Giants a sight for sore eyes Ravens relieved preseason's ending, real work at hand

August 28, 1998|By Gary Lambrecht | Gary Lambrecht,SUN STAFF

Sure, the Ravens would like to win their preseason finale against the New York Giants tonight. It would give them a 4-0 exhibition record and additional momentum going into their most promising regular season since the team moved here from Cleveland 30 months ago.

Yet, with the exception of some players who are fighting for spots on the 53-man roster that must be finalized on Sunday, the Ravens weren't exactly squirming in anticipation as they boarded a train for New Jersey yesterday.

Most of them are banged up and relieved that a strange preseason schedule -- one during which they waited nine days to play Philadelphia on Monday, then prepared for tonight's with one day of practice -- is nearly behind them. They're more excited that the regular-season opener against Pittsburgh at the To Be Named Later Stadium here is finally upon them, and they want to be healthy for the Sept. 6 kickoff.

"If anybody tells you they're not looking toward Pittsburgh, they're lying to you," said tight end Eric Green, who probably will sit out tonight's game with a sore knee.

"Every one of us knows the task at hand. That [the Steelers] is what I've been preparing for this whole off-season," Green added. "I don't want to say we're overlooking this game. It's going to be a tough game. But this game is more about tuning up to go into the Pittsburgh game on a positive note."

Tailback Errict Rhett, who is chasing Jay Graham for the starting job, begs to differ.

"I play every game like it's my last game," Rhett said. "I don't care if it's preseason or we're playing against Jones High School. I want to win. Who doesn't want to win at everything? I've got a mosquito fight I want to win. We're preparing for the Giants, and we want to beat them."

"You play every game to win. That's first and foremost. And we certainly want to win," coach Ted Marchibroda said. "Second, we hope nobody gets hurt and that everybody is well for Pittsburgh."

Among the Ravens' prime objectives tonight is getting their offensive line back to an acceptable performance level after Monday's sloppy showing against the Eagles. The Ravens ran the ball poorly and didn't fare much better on pass protection. Quarterback Jim Harbaugh bailed them out repeatedly with his scrambling ability.

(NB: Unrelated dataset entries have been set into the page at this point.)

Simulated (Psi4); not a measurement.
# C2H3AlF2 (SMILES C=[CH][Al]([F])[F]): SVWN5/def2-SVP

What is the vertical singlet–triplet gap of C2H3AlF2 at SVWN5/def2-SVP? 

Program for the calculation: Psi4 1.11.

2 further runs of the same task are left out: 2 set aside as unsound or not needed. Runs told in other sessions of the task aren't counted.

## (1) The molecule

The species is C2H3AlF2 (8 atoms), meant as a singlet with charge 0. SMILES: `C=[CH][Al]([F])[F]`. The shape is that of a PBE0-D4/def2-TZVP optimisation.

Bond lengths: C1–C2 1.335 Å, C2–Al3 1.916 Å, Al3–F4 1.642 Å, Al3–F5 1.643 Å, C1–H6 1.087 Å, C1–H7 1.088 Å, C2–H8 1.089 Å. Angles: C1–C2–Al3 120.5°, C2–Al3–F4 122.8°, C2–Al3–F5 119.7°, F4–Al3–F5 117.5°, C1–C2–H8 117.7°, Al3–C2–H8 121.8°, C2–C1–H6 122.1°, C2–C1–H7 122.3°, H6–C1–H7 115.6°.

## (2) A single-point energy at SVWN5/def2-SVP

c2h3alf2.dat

Because Marchibroda plans to play the bulk of his starters for only a quarter, the first team needs to rebound quickly. Among the linemen, only first-year center Jeff Mitchell and left guard Wally Williams, who looked sluggish in his first action after a lengthy holdout, will play longer.

Although they suffered the loss of cornerback Jason Sehorn to injury, the Giants figure to test the Ravens defensively. Their front seven includes Pro Bowl defensive end Michael Strahan and outside linebacker Jessie Armstead. Several Ravens linemen said that group was the nastiest they faced in 1997.

"[The Giants] have had a whole week to prepare for this game, and this probably will be the strongest defensive team we've faced so far [this preseason]," Marchibroda said. "They'll be ready."

The Ravens should benefit from the return of Jermaine Lewis, who figures to test the Giants deep from his wide-out position and put pressure on their special-teams coverage as a punt returner.

Defensively, the Ravens, who have allowed only 13 points in the preseason, will be looking closely at a number of backup players.

With the emergence of free-agent rookies like Lional Dalton, Larry Fitzpatrick and Chartric Darby, could the end be near for four-year veteran Mike Frederick or second-year man Chris Ward? With newly acquired safety Corey Harris likely to make the team, are the days numbered for Rondell Jones or Donny Brady?

The Ravens will hold out a number of defenders tonight. Strong )) safety Stevon Moore (shoulder) expects to play on Sept. 6, as do tackle Larry Webster (hamstring), linebacker Cornell Brown (hamstring) and cornerback John Williams (arm fracture).

Offensively, backup lineman James Atkins (knee) will not play, and tight end Brian Kinchen (thumb) should see limited duty, his first of the preseason.

Watch list

1. The offensive line: Against Philadelphia on Monday night, its run-blocking was miserable. Even with deft scrambling by quarterback Jim Harbaugh (five rushes, 42 yards), the Ravens managed only 3.1 yards per carry in the first half. The pass protection also was weak, especially from right tackle Orlando Brown. Left guard Wally Williams showed the effects of his long training-camp holdout, and he needs to rebound. Center Jeff Mitchell gets his final preseason tuneup. He and Williams will play longer than the rest of the starters.